Had The Hills enough runs? It is rarely wise to pontificate on what constitutes a good score in the first innings, but among The Hills’ cognoscenti, it was being suggested that the team was about 50 runs short of a good total. The wicket of Mitchell Thompson was taken by Dylan Blignaut, thanks to a smart catch by Cormac McLoughlin-Gavin when YMCA had only scored 28 runs, and that was the last success which The Hills had during a very chastening afternoon. Jack and Tim Tector batted brilliantly, punished any loose bowling, and ran very well between the wickets. Jack scored 107* and Tim scored 105*, and YMCA reached the target in the 43rd over.
The performance of the Tectors was a bonanza for statisticians as they wondered if brothers had ever scored centuries in the same game in Ireland or for Ireland? There was plenty of time to engage in research and also earn Brownie points because the inclement weather on Sunday made staying at home a necessity. Heatley Tector, Ger Siggins, and Barry Chambers were very helpful in the quest for answers with Heatley quick to point out that Jack (88) and Harry (137) had come very close to this feat in a game against Rush on 3 August 2019.

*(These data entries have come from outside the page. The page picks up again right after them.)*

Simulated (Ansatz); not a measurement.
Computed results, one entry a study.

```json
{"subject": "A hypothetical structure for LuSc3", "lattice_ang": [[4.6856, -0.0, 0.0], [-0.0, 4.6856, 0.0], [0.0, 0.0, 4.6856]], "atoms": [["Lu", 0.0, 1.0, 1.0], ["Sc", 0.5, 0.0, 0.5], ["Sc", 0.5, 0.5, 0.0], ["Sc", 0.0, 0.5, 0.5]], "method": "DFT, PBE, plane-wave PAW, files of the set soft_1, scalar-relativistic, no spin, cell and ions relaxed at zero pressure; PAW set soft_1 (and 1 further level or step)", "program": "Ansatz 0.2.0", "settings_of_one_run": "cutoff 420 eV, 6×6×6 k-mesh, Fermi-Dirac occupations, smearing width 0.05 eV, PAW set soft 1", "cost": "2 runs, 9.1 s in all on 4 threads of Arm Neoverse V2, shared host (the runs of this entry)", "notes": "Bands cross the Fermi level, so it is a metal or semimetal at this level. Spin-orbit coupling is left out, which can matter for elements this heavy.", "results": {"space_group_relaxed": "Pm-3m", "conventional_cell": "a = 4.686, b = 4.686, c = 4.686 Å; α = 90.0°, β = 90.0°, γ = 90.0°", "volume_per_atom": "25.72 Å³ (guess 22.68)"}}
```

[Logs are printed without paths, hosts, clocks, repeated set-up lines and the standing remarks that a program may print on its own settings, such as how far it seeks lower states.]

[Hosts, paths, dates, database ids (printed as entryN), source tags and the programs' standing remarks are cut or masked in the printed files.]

However, the closest was in the Irish Senior Cup in 1995, when North Down beat Downpatrick by 10 wickets, and Charlie Mc Crum scored 125* and Paul, his brother, scored98*. Although not in a limited overs competition, Niall O’Brien (135) and Kevin (171*) scored centuries in a victory over Kenya; incidentally, André Botha scored a century (109) in the same game, and Andy White (92) was only deprived of a century by the declaration.
29th June - the Cricket Leinster Archive Project commenced in earnest on this day. Thanks very much to Joey Mooney for providing the transport and assisting with moving the files from the Sharp household to the van. Thanks to Mary and Cliodhna Sharp for facilitating the transfer of the records which Michael and Mary Sharp had organised so diligently and meticulously over the past forty years. The process of preparing the files for transfer to the Dublin City Library in Pearse Street will now commence. Thanks to John Andrews and to Joey Mooney for ensuring that the files are stored safely at North County CC, Inch.
1st July - early on Friday morning, I participated in a Zoommeeting with a number of cricket afficionados, and I was asked how the sales of the book were progressing. I was able to report that there had been a royalties lodgement that morning to my bank account which I thought was the dreaded “Nelson” - €111, but on closer inspection, it turned out to be €1.11 so my wife may have to opt for Marino rather than Mauritius for the holiday break.
The plan for the rest of the day was straightforward – go to Kenure Park for the T20 game between Typhoons and Scorchers, and then drive down the road to The Vineyard for the game between The Hills and Rush, but to quote Robert Burns, “The best laid schemes o’ Mice an’ Men, gang aft agley, An’ lea’e us naught but grief and pain”. I saw some cricket but nothing like the amount that I had hoped to see. The Typhoons batted first, and a number of batters got starts, but the stand-out performer was Laura Delany who scored 54 runs off 35 balls. There were some interruptions for rain, and the last one ended the game after 16.5 overs.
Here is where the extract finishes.